Congratulations on making it this far. Our team put this guide together so you know exactly what to expect and how to put your best foot forward.
In an initial screening, you'll meet with a hiring manager to determine mutual fit and discuss your approach to product thinking, how you prioritize, and your experience shipping products. If we decide to move forward, your availability will be requested to meet with additional members of our team.
Your interview loop covers a GTM plan presentation and a career deep dive. Each session is designed to understand how you think about products and markets — not to test your ability to recite frameworks.
Three focused conversations designed to understand your craft, your thinking, and your potential as a teammate.
Get to know us while we get to know you. We'll talk shop, answer your questions, and explore your capabilities and interests to ensure the role is the right fit.
You'll present a go-to-market plan for a product of your choosing — past work or a hypothetical. We'll discuss your market analysis, positioning, launch strategy, and how you measure success. More detail below.
We'll cover how you budget your time, manage conflict, work with others, and navigate the balance between time, scope, and quality. Come prepared with real examples.
If our team is aligned that you'd be a great addition, an offer is extended. We move quickly.
This session evaluates your strategic thinking, market awareness, and ability to communicate a product vision. You'll present a go-to-market plan and we'll have a conversation about the decisions behind it.
Choose a product you know deeply — past work is ideal. We're evaluating the quality of your thinking, not the polish of your slides.
Find a quiet environment with a strong internet connection. Keep your phone on do not disturb. A clear mind is your most valuable tool.
Select a product you've launched or a strong hypothetical. Build a concise presentation covering market, positioning, strategy, and metrics. Expect 25 minutes of presentation followed by 35 minutes of discussion.
Be ready to discuss how you've measured product success in the past. Have specific numbers, not vague assertions. If you improved retention by 15%, know why and how.
You have a lot of companies to choose from. Think about what you're looking for and why our team resonates with you.
Don't solve problems in your head. Walking us through your reasoning lets us help if you're headed off-track — and you might find it's easier than you think.
Start your presentation with the problem you're solving and for whom. The best PMs anchor everything in user and market reality.
Quantify your impact wherever possible. Revenue, adoption, engagement, retention — show that you measure what matters and make decisions from data.
Getting stuck is perfectly fine. Step back, walk through what you have, and ask questions. Interviewers respect clarity-seeking.
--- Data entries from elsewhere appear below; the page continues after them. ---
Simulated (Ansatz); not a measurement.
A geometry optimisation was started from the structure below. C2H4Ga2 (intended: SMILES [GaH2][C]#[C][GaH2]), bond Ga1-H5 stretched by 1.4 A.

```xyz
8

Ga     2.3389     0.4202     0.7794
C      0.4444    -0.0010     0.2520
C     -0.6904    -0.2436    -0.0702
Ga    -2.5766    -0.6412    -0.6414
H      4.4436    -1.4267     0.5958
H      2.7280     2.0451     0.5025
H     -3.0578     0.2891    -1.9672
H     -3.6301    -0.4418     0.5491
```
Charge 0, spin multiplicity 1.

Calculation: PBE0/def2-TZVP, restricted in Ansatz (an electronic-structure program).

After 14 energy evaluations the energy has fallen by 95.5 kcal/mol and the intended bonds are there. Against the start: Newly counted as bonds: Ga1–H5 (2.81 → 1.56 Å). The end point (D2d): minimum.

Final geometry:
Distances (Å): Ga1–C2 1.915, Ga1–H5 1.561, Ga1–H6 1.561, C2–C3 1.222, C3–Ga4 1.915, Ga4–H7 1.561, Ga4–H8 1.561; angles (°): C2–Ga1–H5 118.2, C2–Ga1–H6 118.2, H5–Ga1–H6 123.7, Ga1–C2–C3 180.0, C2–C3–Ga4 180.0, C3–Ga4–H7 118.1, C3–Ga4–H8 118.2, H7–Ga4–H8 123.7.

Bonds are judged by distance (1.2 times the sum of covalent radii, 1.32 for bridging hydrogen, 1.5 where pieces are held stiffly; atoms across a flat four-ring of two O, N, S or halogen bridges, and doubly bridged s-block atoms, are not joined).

The best presentations acknowledge what you chose not to do and why. Constraints shape strategy — show that you embrace them.
Show that you talk to customers, understand their workflows, and can translate their needs into product decisions. This is non-negotiable for PMs.
This is a two-way street. Prepare different questions for each interviewer — variety shows genuine curiosity. You might consider writing them down ahead of time.
Product management is a vast field — don't feel you need to know everything. These resources cover the fundamentals.
Marty Cagan's essential guide to product management and discovery
Practical product management advice from industry leaders
Ben Thompson's analysis of technology strategy and business models
Frameworks for thinking about growth, retention, and product strategy
Richard Rumelt's foundational book on what makes strategy effective
It never hurts to hear from an interview coach
The central foundation of our culture. We perform best in a high trust, low blame environment — and that's exactly what we build.
We hire incredibly talented people and give them autonomy in how teams organize and make decisions.
Despite being a distributed team, we believe the largest challenges ahead involve working closely together.
We are not family, but we only win when the team wins.
Altium prides itself in being a leader in innovation — pushing the boundaries of what's possible for electronics design teams.
We are all humans just typing on computers. Let's be real with each other.
There's a universe of things you could know — don't sweat it. Bring the best version of yourself forward, think clearly, communicate openly, and you'll be fine. We're rooting for you.